The Oakland resident who prevailed against the City in a lawsuit over the use of Measure Y tax proceeds has filed a second action against the City.

Marleen Sacks documents deliberate police understaffing while the City continues to collect the Measure Y tax, which by law requires minimum budgeting for officers.

The lawsuit also targets grants to so-called violence prevention programs like Youth UpRising in violation of competitive bidding requirements.


No Training Academies = Deliberate Police Understaffing

As Sacks explains, "The City failed to budget for or conduct any police academies since the end of 2008. Attrition of approximately four officers per month has resulted in police staffing dropping to approximately 770 officers. ... Failing to budget for academies means that the City failed to appropriate the necessary funding required by Measure Y, and therefore collection of the tax was illegal." (Press release, March 18, 2010)

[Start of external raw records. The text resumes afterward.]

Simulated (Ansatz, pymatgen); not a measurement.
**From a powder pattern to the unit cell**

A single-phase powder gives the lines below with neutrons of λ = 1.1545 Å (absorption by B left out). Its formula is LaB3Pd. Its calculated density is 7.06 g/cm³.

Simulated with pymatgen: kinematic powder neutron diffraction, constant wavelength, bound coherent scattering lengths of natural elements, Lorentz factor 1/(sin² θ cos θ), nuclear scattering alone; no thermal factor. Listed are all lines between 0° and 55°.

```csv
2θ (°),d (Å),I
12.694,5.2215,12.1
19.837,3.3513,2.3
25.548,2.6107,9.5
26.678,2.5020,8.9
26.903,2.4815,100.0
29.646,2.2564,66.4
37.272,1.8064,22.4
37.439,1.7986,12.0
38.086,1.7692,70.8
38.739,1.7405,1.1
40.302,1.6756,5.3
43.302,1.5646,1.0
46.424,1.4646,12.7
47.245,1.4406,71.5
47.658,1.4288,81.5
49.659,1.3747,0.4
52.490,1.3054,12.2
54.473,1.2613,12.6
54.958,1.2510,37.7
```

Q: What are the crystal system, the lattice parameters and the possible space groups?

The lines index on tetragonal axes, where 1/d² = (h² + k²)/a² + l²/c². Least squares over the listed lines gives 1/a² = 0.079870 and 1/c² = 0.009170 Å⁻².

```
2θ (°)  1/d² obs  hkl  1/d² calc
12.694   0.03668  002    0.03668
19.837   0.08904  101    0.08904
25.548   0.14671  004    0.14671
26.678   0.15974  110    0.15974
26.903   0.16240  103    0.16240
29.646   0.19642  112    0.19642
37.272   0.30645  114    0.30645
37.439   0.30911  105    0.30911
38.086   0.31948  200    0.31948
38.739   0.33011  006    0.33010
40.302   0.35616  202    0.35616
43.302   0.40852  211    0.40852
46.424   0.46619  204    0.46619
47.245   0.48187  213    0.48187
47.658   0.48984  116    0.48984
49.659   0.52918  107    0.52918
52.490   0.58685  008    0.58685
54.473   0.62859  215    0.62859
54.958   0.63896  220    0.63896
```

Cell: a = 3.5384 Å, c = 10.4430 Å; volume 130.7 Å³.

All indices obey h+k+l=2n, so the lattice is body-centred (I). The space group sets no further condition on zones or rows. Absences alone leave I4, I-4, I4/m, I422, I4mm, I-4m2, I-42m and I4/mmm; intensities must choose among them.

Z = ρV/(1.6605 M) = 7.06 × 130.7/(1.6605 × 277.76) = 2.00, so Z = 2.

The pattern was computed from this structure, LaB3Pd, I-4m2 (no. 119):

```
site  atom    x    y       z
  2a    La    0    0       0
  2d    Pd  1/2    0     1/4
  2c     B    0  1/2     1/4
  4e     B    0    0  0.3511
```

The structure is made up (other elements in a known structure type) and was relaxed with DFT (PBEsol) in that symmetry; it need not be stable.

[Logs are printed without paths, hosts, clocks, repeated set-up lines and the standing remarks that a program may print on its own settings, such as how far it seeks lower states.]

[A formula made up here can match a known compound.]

When Measure Y was on the ballot in 2004, councilmember Jean Quan insisted it "brings the total number of police to 802." In all but a few months of the five years that Measure Y has been in effect, the City has had fewer than 802 officers. The City's game plan is: collect the money but use it for political pork, not officers. Sacks already won one lawsuit over the matter. She hoped the City would "engage in meaningful settlement discussions, and honor the commitments of Measure Y." In the face of City refusal to remedy the situation, Sacks has begun a second lawsuit on new or newly discovered violations.


City Budget Crunch? Youth UpRising Just Grabs More Money

The City also hands out Measure Y grants for social programs. Youth UpRising, for example, gets a guaranteed $300,000 a year in a five-year deal – with no obligation to deliver any service in return. If the City wants actual counseling and other programs, the agency demands and receives additional grants.

Instead of revisiting the grant at a time of budget reductions, service cuts, City layoffs and employee furloughs, Youth UpRising has grabbed more.

In 2008 Youth UpRising took in almost $5 million in grants from Oakland, the County, and foundations – but it spent only $3 million, tucking a $1.8 million profit into bank accounts. (Form 990, fiscal year ended June 30, 2008)

Executive director Olis Simmons paid herself $178,000 in 2008, nearly the same as the mayor of the whole city.

She also doled out $230,000 in grants to 29 other agencies, building a network of political obligation. There is no public deliberation or oversight of these grants.

For example, Simmons handed $25,109 to the Destiny Arts Center during the year ended June 30, 2008. In March 2008 Daryell Barker, a so-called dance instructor at Destiny Arts paid with Youth UpRising money, was apprehended for sodomizing an 11-year old girl. He was also found to be in illegal possession of a sawed-off shotgun in the Sycamore Street house where he brought the girl. (Oakland Tribune, March 13, 2008)

The money spent by Youth UpRising on all its operations works out to about $10,000 a day. That sum pays an exorbitant salary to the poverty pimp who runs it, fails to screen "instructors" who work with young girls, builds a network of agencies living on hidden grants from public funds, and glorifies gutter rappers by welcoming them as so-called career counselors.

While Marleen Sacks pursues remedies in court, winning judgments affecting about $80 million, councilmembers like Quan have still not got the message. Oakland residents want basic services for the taxes they pay, beginning with:

  • Enough police so that Oakland does not rank as the fourth most dangerous city the country

  • Maintenance of streets, sewers, and parks;

  • Libraries open and staffed with librarians and aides, not paper-pushing executive flunkeys for the library director.

Is that so hard to understand? When politicians are in league with poverty pimps, apparently so.